The Wahclella Trail, Gorge 400 Trail, and portions of the Larch Mountain Trail between Multnomah Falls and the Wahkeena Trail are all reopened as well. Other trails closed by the 2017 Eagle Creek Fire remain closed, including several around Eagle Creek and neighboring John B. Yeon State Park.
Hikers are encouraged to exercise caution as they return to the Eagle Creek Trail and other areas damaged by the wildfire, the forest service said. Already prone to landslides during the rainy season, the many canyons and cliffside areas can be especially dangerous after strong rains or windstorms.

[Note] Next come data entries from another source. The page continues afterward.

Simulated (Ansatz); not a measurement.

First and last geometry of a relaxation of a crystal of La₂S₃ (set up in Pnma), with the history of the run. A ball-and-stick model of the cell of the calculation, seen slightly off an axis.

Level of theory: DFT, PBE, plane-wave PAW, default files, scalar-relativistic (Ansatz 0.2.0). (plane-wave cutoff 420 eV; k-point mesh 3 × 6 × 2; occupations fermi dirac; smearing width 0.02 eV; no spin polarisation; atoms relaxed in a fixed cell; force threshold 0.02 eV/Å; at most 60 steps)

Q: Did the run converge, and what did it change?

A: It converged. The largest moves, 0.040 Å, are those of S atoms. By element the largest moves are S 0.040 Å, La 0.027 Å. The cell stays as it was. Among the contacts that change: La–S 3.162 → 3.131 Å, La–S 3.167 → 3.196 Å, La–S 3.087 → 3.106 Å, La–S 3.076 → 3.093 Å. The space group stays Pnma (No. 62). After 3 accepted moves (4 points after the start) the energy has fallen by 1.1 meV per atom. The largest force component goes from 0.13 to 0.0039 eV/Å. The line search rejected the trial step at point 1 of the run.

Drivers will also want to check for road closures. The exit to Eagle Creek off Interstate 84 has closed intermittently due to landslides over the last year, closing most recently on Wednesday.
Reopening the Eagle Creek Trail is a big achievement for officials in the Columbia Gorge, following several years of collaboration between the U.S. Forest Service and the Oregon Parks and Recreation Department, with work done by the Pacific Crest Trail Association, Trailkeepers of Oregon, Washington Trails Association and Friends of the Columbia Gorge.
The 25-mile trail is one of the most popular destinations in the Columbia Gorge, home to several scenic waterfalls found only a few miles from the trailhead. Hikers will now get their first look at how the natural area fared following the fire.
Volunteers and employees spent thousands of hours clearing and rebuilding trails, cutting downed trees, replacing bridges, rebuilding structures and mitigating invasive species to make the area safe for hikers to return.
“On behalf of our interagency team I would like to express our gratitude to the public for your patience and support and to all the volunteers whose unwavering commitment, dedication and resources, facilitated our ability to open these trails today,” forest supervisor Lynn Burditt said in a news release Friday.
The Eagle Creek Fire was started on Sept. 2, 2017, by a firecracker on the Eagle Creek Trail. The fire burned more than 48,000 acres in the Columbia River Gorge, torching forests around popular hiking areas on the Oregon side of the river. Hundreds of people were evacuated, and 176 hikers required rescue as the blaze quickly spread.
Hikers can check the status of U.S. Forest Service trails at fs.usda.gov/recmain/crgnsa/recreation and Oregon state park trails at stateparks.oregon.gov.